There is a line in a hymn, I think it’s sung at funerals or as they’re called in the Catholic church, Mass of Christian Burial. It goes, “from death into life.”
I began attending this celebration of life by accident in one of my early days of attending Mass. I was there, and I couldn’t leave without drawing unnecessary attention to myself, so I remained, hidden in plain sight, in one of the back pews, wishing I was invisible, feeling as though I didn’t belong in such an intimate family gathering. I was, however, wrong – this mass invites the community members, the congregation; to be in communion with the family, to send their loved one on their next journey. I followed the program, I sang along, I prayed, and I found something in that service. I think my first funeral service was for a woman named Dottie. I still have her program in my church papers that I’ve collected and saved.
After that first time, I continued to go to the Rite of Christian Burial when it occurred during the daily mass time. I almost never knew until I arrived at church, and after one or two more, I found great comfort in this Mass.
But I still didn’t get it – that death into life bit.
I could never understand that phrase. How can you go from death into life?
It wasn’t until after my spiritual conversion, and after passing this tree, always on my way to my writing workshop.

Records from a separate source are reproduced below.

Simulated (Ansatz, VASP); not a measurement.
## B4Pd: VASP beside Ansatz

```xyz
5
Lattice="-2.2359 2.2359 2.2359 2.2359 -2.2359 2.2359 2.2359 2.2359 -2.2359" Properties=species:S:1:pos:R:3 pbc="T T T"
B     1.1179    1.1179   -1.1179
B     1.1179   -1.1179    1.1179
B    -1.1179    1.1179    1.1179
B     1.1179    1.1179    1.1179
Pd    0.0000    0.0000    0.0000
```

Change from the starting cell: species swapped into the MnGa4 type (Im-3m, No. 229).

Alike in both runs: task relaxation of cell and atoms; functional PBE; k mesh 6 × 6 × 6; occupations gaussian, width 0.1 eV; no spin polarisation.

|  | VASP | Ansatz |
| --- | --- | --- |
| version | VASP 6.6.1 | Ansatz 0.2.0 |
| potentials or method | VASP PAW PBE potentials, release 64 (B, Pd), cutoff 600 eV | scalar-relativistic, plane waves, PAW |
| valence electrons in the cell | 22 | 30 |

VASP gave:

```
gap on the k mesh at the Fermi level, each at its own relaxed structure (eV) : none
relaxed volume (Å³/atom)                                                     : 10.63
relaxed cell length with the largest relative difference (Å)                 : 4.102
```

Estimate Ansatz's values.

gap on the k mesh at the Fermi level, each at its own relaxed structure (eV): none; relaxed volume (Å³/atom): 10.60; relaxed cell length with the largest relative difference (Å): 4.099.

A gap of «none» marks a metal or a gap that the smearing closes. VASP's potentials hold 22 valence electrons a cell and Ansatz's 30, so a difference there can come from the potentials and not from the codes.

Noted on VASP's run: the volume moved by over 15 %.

On the way to the library, I passed the church adjacent to this tree, and the cemetery that surrounds this tree, and one spring day it was gloriously sunny and bright, and the green leaves had sprouted and grown.
I could see them bright against the white of the siding on the church building; this delicate new growth rising from the fallen tree, its life long thought buried and gone.
This was when I could grasp death into life, life from death, the infinite from finite, everlasting life from our journey on earth.
Now, when I sing the hymn, I picture this tree when I sing death into life.